There is no getting around it. Mary of Bethany dumped her entire retirement savings over Jesus’ feet. She also made herself entirely vulnerable while doing it. If that doesn’t take your breath away, check your pulse to see if you are still breathing.

This is where I know I have been a Christian for too long. These kinds of very familiar stories can cause the eyes of my soul to glaze over. I have heard them so many times and enough mediocre sermons on them to boot.

So how can I rescue this story from the “yawn factor”? Maybe by asking myself where my real security in life is. Would I be willing to give my entire 401K to a person in need? Am willing am I to show my love for Jesus in a society that doesn’t even acknowledge Easter as a secular holiday worthy of a day off any more?

I can feel my heart racing as I type these naked questions. I know right now what my answer is to both of them. But there is hope.
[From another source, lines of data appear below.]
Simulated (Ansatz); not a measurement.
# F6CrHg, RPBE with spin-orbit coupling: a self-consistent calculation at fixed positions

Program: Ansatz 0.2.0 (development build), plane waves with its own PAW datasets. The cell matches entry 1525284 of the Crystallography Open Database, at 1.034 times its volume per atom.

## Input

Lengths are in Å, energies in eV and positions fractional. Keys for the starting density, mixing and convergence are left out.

I don’t have to make this kind of leap of faith all at once. Mary of Bethany had spent a lot of time in the presence of Jesus. She was so in love with him that nothing else mattered to her. She knew that in giving her all with her all that Jesus would somehow protect her.

For me to get to the same point, I need to spend a lot more experiential time with Jesus. I do not need another sermon or Bible study on this text. I need to live with Jesus, every minute of every day, a fact that calls me to some intentional training in and of itself. I need to pray to be so flooded with the love of God and love for God that nothing else matters in my life.

Do I even really want that?

It is only when we are honest with ourselves as to what we really want out of our faith in Christ that there is hope for going deeper (or not). And if we do not want that kind of radical discipleship, that is OK but please be honest with yourself and with others. Stop pretending because in this case, we can’t have our cake and eat it, too. We really can’t.

How many times have you heard this story? I once heard that this was the most preached on Scripture among churches that do not follow the lectionary based readings for the Church Year. Have you heard it so often that it has lost its impact on you?

One way to change that would be to do a lectio divina, or spiritual reading, with it. In Lectio divina, you read with an ear to hearing what God has to say to YOU today, right now. Also, you seek to identify which character in the story you most identify with right now: the prodigal? The older brother? The waiting Father? It is a kind of reading with both the mind and the heart. That allows for the possibility of transformation through the story. It moves from the reading of an objective “adult” to a teachable child.

Martin L. Smith in “A Season for the Spirit: Readings for the Days of Lent” is talking about Jesus saying we must become like children to enter the Kingdom of Heaven. He writes: “Where the authority of the child is denied there will inevitably be spiritual sickness. One of the things God is doing with the church today, as it is purged and humiliated by the fading of its prestige and its loss of power, is exposing its long-standing sins to the light. Hundreds of churches dare not claim that that they represent the abundance of life Jesus came to bring, or manifest the fire he came to cast upon the earth. Plain for all to see is worship leaden with deadly seriousness or hollow with triviality, relationships petty and self-concerned, an ethos flat with boredom. In the churches where the child has been stifled, there seems no air left to breathe–or else it is rank with the acrimony of ecclesiastical controversy.”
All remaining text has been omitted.